Saturday, May 9, 2020

batch auctions for foreign exchange

The foreign exchange market is quite decentralized, and I've been thinking recently that it might be convenient for some players in the market for there to be a daily batch auction, perhaps early in the morning in NYC, late morning in London, and evening in Tokyo.  Academics often seem to like batch auctions for the thickness (liquidity) they offer, but one of my motivations was the existence of currency derivatives and indexes; there are traders who may be trying to hedge in the spot market against an "end-of-day" risk, and I thought having a batch auction that provided fixes for derivatives would make it easier to avoid some basis risk.

Foreign exchange markets can feel a bit like barter in some ways; if I'm buying pounds from a trader in London, we'll both think of ourselves as the buyer, and if someone in Europe wants to trade dollars for yen, it's not clear whether that's a purchase or a sale.[1]  In some ways, a centralized auction alleviates the double-coincidence-of-wants problem and makes barter feasible and even makes money (or, in this case, a vehicle currency) redundant, but there is a complication: consider a trader who enters, into the auction, an order expressing a desire to exchange 10 euros for 900 yen, and suppose the auction determines that the clearing price is 100 yen per euro.  A European entering an order to buy 900 yen expects to end up exchanging 9 euros for 900 yen, while a Japanese person entering an order to sell 10 euros expects to exchange 10 euros for 1000 yen.  An American may wish to hand over 10 euros and receive 900 yen and to receive the gains from trade in US dollars.  An order now should specify the currency of the order, which may be the currency the trader wants to buy, or sell, or something else.  In more generality, the trader may express three baskets of currencies, expecting that, if the trade is executed, the trader will give up basket A and receive basket B and some multiple of basket C such that the currency received and the currency provided have the same value at the clearing prices.

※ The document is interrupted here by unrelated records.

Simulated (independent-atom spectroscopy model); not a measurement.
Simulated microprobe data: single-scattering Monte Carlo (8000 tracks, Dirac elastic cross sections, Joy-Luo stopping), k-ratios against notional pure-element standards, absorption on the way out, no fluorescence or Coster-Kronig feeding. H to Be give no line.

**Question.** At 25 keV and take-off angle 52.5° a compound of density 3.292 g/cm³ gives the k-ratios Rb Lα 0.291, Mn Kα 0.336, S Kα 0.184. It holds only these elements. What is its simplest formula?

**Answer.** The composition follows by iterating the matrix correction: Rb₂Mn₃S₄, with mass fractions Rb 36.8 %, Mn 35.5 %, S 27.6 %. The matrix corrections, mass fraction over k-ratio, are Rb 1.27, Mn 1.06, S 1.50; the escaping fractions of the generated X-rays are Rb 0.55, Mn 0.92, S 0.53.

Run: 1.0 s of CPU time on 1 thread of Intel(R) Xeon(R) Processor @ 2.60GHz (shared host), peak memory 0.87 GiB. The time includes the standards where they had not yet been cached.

Actually determining how to clear the markets turns out to be equivalent to solving a convex optimization problem, at least if currencies are arbitrarily divisible and orders can be partially executed, at least provided that, for each order that executes, the currency associated with that order is provided by some combination of other orders that execute.  The solution technique is likely to involve iteratively finding the excess demand for different currencies given different price vectors, and it seems likely that in a practical distributed setting you would want to group orders by currency, where you would first figure out, given the proposed price, which orders execute, the total gains from trade those orders, and how much currency that adds to the demand vector.  One potential complication here is created by orders that clear exactly, with no gains from trade, which may end up partially executing; when excess demand of different groups of orders is being aggregated it may be necessary, especially late in the process of finding the execution price, to retain a lot of possible excess demand vectors to aggregate the partial calculations.


[1] This is the source of some confusion regarding options at times; the terms "put" and "call" are similarly poorly defined.  In some ways, though, this is clarifying, though I think I should let go of this particular tangent at this point.